Return to Links

A gentle, rambling HTML tutorial

Introduction

It's not always appreciated that when you use a Browser, such as Internet Explorer, what you are actually doing is running a computer program - called, not surprisingly in that case, Internet Explorer! (There are many other Browsers; some better, some better still.)

As everybody knows, most computer programs require data in order to work.

The basic set of data a Browser needs is a Web Page. (Key concepts, such as Browser and Web Page, will, for emphasis, receive capital letters.)

Computer programs are usually pretty finicky about their data: they like the data to be just so or, in the jargon, in the correct format.

A Browser is no exception: if you present it with garbage for data, the results will be unpredictable - or, actually, only too predictable! Remember GIGO: Garbage In Garbage Out.

So, if for some crazy reason you want to produce Web Pages, you have to try to humour the Browser by getting the format right.

That's where HTML comes in.

Some preliminaries about HTML

The idea of HTML is to provide you with a set of rules for writing a Web Page so that a Browser will know what to do in order to produce the display that you intend.

Why is it called HTML? The letters stand for HyperText Markup Language. Three little words, so let's take them one at a time - in reverse order, if you don't mind.

My dictionary says that Language is 'the method of human communication, either spoken or written, consisting of the use of words in an agreed way'. So that's alright, then! HTML is the method of communicating with a Browser in an agreed way, so that the poor Browser can try to do what you intend. The good news is that, as with many languages, it's not difficult to get started with HTML - trust me!
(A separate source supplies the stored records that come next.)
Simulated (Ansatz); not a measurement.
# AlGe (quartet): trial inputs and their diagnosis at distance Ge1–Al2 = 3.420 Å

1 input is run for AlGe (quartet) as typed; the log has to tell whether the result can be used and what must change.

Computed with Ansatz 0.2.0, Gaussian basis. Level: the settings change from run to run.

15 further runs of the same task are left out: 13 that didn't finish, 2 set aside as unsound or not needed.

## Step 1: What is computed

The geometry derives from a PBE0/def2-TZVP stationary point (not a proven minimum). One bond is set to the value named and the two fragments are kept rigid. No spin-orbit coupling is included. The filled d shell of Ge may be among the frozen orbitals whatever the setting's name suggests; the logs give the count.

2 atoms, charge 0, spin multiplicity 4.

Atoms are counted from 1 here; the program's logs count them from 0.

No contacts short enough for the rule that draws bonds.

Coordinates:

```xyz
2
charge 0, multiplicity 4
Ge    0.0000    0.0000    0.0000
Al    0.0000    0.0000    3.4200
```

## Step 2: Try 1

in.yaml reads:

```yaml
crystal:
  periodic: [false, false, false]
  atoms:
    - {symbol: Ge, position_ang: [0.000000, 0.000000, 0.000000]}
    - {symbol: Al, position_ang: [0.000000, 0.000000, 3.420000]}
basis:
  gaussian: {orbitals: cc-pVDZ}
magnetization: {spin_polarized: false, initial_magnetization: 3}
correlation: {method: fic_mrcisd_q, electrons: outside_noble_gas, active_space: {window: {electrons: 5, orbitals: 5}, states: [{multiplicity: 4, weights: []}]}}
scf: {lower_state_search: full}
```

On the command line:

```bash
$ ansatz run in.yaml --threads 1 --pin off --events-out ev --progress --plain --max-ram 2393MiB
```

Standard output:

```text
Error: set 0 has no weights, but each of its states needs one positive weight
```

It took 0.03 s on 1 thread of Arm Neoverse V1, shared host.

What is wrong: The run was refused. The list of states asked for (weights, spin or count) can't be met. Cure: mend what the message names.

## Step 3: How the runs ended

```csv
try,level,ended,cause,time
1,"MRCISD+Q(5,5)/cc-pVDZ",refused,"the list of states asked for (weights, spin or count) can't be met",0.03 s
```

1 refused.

Inexplicably my dictionary has never heard of Markup. In prehistoric times - that is, before the Internet - Markup was the standard way of communicating Text instructions to typists or printers. (Nothing to do with increasing prices, by the way!) Markup consisted of an agreed set of symbols - it was hardly a Language, really - and there were rules for using the symbols. Similarly HTML has an agreed set of symbols, called Tags, and a set of rules for assembling these Tags into a Web Page. A Tag consists of one or more symbols - typically a word, but not always - enclosed in a pair of angle brackets, such as <a>, <br />, <table> and so on.

Finally HyperText: fancy word; simple idea. HyperText allows you to tell the Browser to jump about, either within a Web Page or between one Web Page and another. It is no exaggeration to claim that HyperText is by far the most important concept behind the Internet; there would be no Internet to speak of but for HyperText. Imagine only being able to look at a single Page of Text, without the ability to Click and thus jump to somewhere else. For some reason, the Tag in HTML which effects the jump is called an Anchor and that's what the aforementioned <a> Tag is about. All will be made clear!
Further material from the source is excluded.